Monday, April 16

Taxing

Had this blog been in production in the mid to late 1990's it undoubtedly would have been dominated by a litany of parking and parking related complaints. I'm talking total and complete domination. Those parking fairies followed me around college with their ticket books as if I were Orenthal James!

I got $75 tickets for "parking on the lines" when my old behemoth car wouldn't fit inside the lines. A Campus Parking "officer" once gave me a ticket for parking in a fire lane when my car broke down there (and I was sitting in it. In the rain. At 2am. Crying). But my favorite was when I'd return to the car and find it adorned with a ticket for "expired meter" while the meter in question was still fully fed. Once I could have sworn I heard it burp.

With no appeals process in place and no recourse whatsoever, the asshole bastards of Campus Parking acted with disgusting impunity. In fact, at one point during my illustrious college career, I was to pay almost as much to The University of Maryland in parking tickets as tuition. The special exclusive article I wrote for the school paper (an audience of over 35,000) detailing the generalized cruelty and inherent intellectual challenges of the Campus Parking department could certainly have made matters worse, but luckily enough for me, the Campus Parking staff were (and likely remain) not only as stupid as I had depicted but illiterate as well, so I escaped furthering their wrath while furthering my reputation as The Ticket Maven.

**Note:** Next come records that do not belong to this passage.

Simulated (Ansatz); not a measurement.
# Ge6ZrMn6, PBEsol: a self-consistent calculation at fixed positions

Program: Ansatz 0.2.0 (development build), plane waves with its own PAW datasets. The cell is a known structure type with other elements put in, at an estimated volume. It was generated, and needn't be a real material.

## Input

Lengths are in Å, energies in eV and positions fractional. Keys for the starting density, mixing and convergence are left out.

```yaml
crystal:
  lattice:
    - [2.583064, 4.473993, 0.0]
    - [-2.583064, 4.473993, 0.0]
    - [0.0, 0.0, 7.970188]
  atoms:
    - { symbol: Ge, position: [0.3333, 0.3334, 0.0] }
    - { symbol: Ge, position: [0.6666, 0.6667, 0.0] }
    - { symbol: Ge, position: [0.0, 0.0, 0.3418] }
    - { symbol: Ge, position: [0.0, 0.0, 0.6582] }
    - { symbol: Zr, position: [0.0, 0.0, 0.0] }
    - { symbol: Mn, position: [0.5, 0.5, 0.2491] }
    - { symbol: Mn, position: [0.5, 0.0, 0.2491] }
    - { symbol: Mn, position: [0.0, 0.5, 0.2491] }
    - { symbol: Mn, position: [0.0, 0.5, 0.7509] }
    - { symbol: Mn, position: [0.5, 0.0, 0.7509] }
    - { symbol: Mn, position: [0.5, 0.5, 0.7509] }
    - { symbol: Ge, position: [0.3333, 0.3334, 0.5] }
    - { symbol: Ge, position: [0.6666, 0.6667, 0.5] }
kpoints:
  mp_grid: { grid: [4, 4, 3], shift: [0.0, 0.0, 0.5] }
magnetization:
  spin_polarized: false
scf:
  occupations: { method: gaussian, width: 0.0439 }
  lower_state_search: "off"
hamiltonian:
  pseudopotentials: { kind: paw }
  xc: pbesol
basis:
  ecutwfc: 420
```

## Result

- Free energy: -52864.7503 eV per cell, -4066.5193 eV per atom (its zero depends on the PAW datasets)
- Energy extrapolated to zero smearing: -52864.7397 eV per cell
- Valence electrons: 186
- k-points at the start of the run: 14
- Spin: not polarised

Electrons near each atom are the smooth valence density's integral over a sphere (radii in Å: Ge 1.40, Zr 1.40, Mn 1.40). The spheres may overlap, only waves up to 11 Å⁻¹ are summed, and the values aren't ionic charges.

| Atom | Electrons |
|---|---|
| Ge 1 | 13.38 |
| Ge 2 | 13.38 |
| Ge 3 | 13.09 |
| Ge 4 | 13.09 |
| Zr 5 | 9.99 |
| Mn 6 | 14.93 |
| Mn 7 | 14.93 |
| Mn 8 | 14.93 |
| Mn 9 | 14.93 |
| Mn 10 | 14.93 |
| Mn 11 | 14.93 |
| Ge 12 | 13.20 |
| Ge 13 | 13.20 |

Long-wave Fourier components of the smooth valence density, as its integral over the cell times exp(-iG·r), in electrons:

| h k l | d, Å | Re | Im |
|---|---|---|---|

As it turns out, had I paid all of the parking tickets that I received nearly a decade ago (and possibly had I also not accused the Campus Parking department of widespread mental retardation in a very public forum), I would have had a nice chunk of cash returned to me this year from the state of Maryland. Instead, my 2006 state tax return was "intercepted" and garnished as if I were Orenthal James.



8 comments:

Anonymous said...

I get it. They're nickel-and-diming you (those dirty bastards)

I used to have this plan for a product of a private "boot" that you could put on your wheels so that the city could never boot you or tow your car themselves. I got booted a lot when I lived in Dupont circle, and no, that's not code for anything.

Anonymous said...

Garnished, huh? With like carrot curls or cherry tomato roses?

that girl said...

college park, eh? when i lived down there i heard that the only city in the US that issued more tickets was san francisco.

Lola said...

wow.. it took them this long to catch up to you... and then wham.. bastards.

RunninOnEmpty said...

Serious?? No way! I actually had my graduate degree held up until I paid a 10 year old parking ticket. Should've picked a different school I guess.

Scottie said...

Nice! I can't believe they waited this long. Isn't it past some statute of limitations?

NoodleP said...

ok - so what is with you and tickets. And 10 years after the fact is total crap!

dara said...

When I was in my last semester of law school at Florida, I had to leave campus at lunchtime for my internship, but when I had to be back for class in the late afternoon, there was never any parking. Sure, you could drive around the parking lots for an hour or more hoping to find someone going to their car, but the odds of success were about 1:100, and I'd miss class by doing that. So, since I had a small car, I started creatively inventing spots -- you know, parking in places where it didn't clearly state that I couldn't park.

The end result, of course, was that for about two weeks, I got a parking ticket every single day. I actually paid the tickets, though, since they were only about $15 each.

Then I got a note saying that if I got another ticket, I wouldn't graduate. I was annoyed with this, considering it was the same school that let football tailgaters -- and not students -- park at the law school library the weekend before finals.

So, choosing the lesser of two evils, I started skipping class. I got a C+ in Family Law, but I still managed to graduate.

I think the point of this is that parking ticket hassles are common to everywhere with a big college. But maybe I was just venting.